Before getting to the ins and outs of a gun trust, let’s start with what is a trust. Trusts are essentially “legal buckets” that hold property. And if that property makes money, the trust is taxed on that money. You can put your house, your car and all your savings into a trust. When you do, for the most part it becomes bulletproof with respect to creditors. A valid trust instrument will prevent a person suing you from accessing your home, car and personal property if the trust is properly designed and properly administered under state law.
Trusts are usually thought of as a wealth-maintenance device. They also allow for property to pass to beneficiaries under the trust outside of probate. Trusts are not one-size-fits-all documents. Anyone who tells you otherwise is trying to sell you something.
What Is a Gun Trust?
Gun trusts are different from traditional trusts. Unless you have firearms that are regulated under the National Firearms Act or plan to acquire some, you likely do not need one. That’s because the gun trust is designed with the NFA in mind.
A gun trust is a revocable trust. It can be terminated by the person setting it up (the trustor). Because it is revocable, it does not provide protection from creditors. It provides protection from the ATF. The main benefit of a gun trust is flexibility. It allows multiple trustees. Trustees are the persons that administer a trust and are responsible for it. So long as those trustees are 18 years of age or older, they can legally have possession of NFA-related items (suppressors, etc.) that would otherwise be impermissible.
Let’s suppose you’re 60 years old and you have three children, ages 32, 21 and 17. As the trustor of a gun trust, you can have the two older children serve as co-trustees with you. They can then use and have legal possession of the items in your gun trust even though they did not purchase them. When you die, there is no need for transfer of the NFA items. Those firearms are property of the trust and become the responsibility of the surviving trustees. When your youngest child becomes eligible, he can be added to the trust.
There are multiple entities on the internet selling NFA gun trusts. However, a far better option is to see an attorney who actually drafts these trusts, understands the National Firearms Act and has read the cases interpreting the trust statute. Creating the trust legally and ensuring it meets the requirements of the statute require legal advice, which no one selling you a form over the internet can provide. You’ve likely invested thousands in your firearms and NFA items. It makes sense to spend a few more dollars and get excellent legal advice rather than buying something off-the-shelf.

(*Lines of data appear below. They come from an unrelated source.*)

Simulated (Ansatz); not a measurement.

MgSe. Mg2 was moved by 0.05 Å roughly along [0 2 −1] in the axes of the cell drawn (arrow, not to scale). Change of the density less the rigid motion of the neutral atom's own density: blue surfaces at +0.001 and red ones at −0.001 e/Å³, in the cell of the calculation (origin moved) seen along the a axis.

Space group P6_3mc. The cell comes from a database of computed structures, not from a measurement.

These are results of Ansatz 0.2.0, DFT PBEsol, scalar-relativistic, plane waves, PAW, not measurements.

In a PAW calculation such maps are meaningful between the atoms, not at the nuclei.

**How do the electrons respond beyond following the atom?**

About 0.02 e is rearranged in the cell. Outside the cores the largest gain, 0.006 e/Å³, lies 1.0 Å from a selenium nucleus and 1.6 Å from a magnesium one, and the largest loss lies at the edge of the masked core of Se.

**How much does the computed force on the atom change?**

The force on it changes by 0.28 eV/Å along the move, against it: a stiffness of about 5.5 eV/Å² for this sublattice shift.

You could expect to pay an attorney between $200 and $800 for the creation of a gun trust. While this might be more than you would like to spend, it’s money well spent. Pay a little more upfront and get professional help to protect yourself and your trustees. How many horror stories have you heard about a parent failing to draft a will and leaving their children to deal with a legal nightmare in probate? A good attorney knows where the land mines are and can help you avoid them.